Before you embark on building a product that uses Machine learning, ask yourself, are you building a product around a model or designing an experience that happens to use a model. While these might feel like a chicken or an egg dichotomy, the answer can significantly change the validity of your product. From my experience building a product around a model is often fraught with complications, reductions in scope or performance, and an end result that looks and feels very different than the original concept. However, I’ve found when you design a product or experience that happens to achieve its effect by using a model it has routinely resulted in better outcomes across the board.
Any model you build will attempt to faithfully learn the patterns in the data you provide. That’s why it is so hard to build a product around a model. The incentive to make the best model often does not lead to choices that benefit people that consume the model’s output. Instead, keep your product goals in mind when crafting your training and tests data sets. That way you can avoid the trap of chasing down the best offline model accuracy.
For Textio, one example of good model building incentives comes from our recruiting mail product. The models that power this writing experience aim to understand the context and content people are writing as well as how the patterns in their writing relate to the chance that someone will respond to their mail. We don’t train these models on data from all kinds of email communication, rather we focus on the domain we expect to match the writing experience we are trying to create. In this case we curate mails from recruiters intending to reach out to a passive candidate with the goal of drawing them into the hiring process. We purposely set out with a narrowly defined goal.
Narrow goals are harder for a model to pick up, but the person using the product will see much more value. A model trained on a wider array of email types might obtain better response rate prediction accuracy on paper (after all, spam is a well-studied problem) but it’s unlikely to help you improve passive candidate sourcing. Put another way, why would you build a model that learns all animals in the zoo, when all you really want it to find and understand are elephants.

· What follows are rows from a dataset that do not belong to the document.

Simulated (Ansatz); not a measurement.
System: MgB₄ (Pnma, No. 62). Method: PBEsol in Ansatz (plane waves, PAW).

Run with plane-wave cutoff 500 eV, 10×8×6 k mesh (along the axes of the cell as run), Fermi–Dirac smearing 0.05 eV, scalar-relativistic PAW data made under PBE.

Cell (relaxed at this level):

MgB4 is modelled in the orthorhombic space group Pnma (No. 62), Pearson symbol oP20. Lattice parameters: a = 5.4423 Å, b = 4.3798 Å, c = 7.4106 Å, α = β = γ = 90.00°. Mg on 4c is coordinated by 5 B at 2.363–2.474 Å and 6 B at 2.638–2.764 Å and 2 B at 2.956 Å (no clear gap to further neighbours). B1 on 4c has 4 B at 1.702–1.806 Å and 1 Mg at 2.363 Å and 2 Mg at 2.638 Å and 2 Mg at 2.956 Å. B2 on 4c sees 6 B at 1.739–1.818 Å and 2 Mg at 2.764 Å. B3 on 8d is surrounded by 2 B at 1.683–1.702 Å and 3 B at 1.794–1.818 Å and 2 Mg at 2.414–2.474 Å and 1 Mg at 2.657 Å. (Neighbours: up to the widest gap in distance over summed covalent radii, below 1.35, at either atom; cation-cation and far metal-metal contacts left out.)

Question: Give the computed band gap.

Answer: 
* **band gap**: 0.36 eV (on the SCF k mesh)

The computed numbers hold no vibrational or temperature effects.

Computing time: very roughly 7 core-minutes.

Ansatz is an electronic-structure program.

The key to a successful model is ensuring you have the type of data that is most relevant to your product and the people that use it. One way to gain this insight is to monitor the data people provide to you within your product. You can do this before you even build the first model. For example, if we trained our recruiting mail models on data predominately composed of short documents (100 words or less) but monitoring reveals that word counts in production are routinely above 400 words, that is a red flag! It’s unlikely that the predictions Textio is providing are still meaningful given how different those documents might be from the ones the model has seen before.
While this sounds clear in principle it’s often hard to achieve in practice. It takes work to curate data sets that represent the inputs you want a model to learn. While your narrowly focused model that solves a real business problem works hard to provide relevant predictions it can, at times, receive data it has quite literally never seen before. Let’s say you have instrumentation set up and can measure the difference between your training data and the data your product sees day in and day out. What do you do if the difference is meaningful? For our recruiting mail product, we built a model that checks, as someone is typing, whether the content looks like a recruiting mail. If not, we don’t send that text to the scoring model. This is another narrowly defined goal that serves the product purpose of preventing our scoring models from providing guidance and feedback on a document far different than something they have seen before. I call this approach layering, which results in a product that has many predictive capabilities without the downside of having it all wrapped up in one mega model.
Beyond monitoring your models in production, it is important to enable your product to collect its own labels. Often these labels include the outcomes you care about the most and that provide the best value proposition to people. When you bootstrap a data set for a new model you often do creative things to collect labels. You might have access to information that is correlated with the real outcome you care about, you might crowd source labels, or you may even start with simple heuristics and rules.
All of these are valid ways to get into the game but the long-term data product needs a consistent source of quality labels. Indeed, all of the monitoring you put in place is only useful if you are collecting labels that allows you to change your model. As an example, when we inform someone that they do not appear to be typing a recruiting mail we add a button to the bottom of the dialog allowing them to ignore the warning. This button is instrumented to collect the signal that our prediction might be wrong. This label is then used to improve the model itself.
When I worked at a search engine it dawned on me one day that the primary interaction with any model I built would be a blank text box on the internet. What you learn from this is that people can and will type literally anything you can imagine into that box. At Textio our data products power an augmented writing experience that has opened my eyes to unimaginable diversity in language. If you design a product first and foremost while using machine learning to achieve specific objectives rather than building a model and wrapping a product around it your customers and your future self will thank you kindly.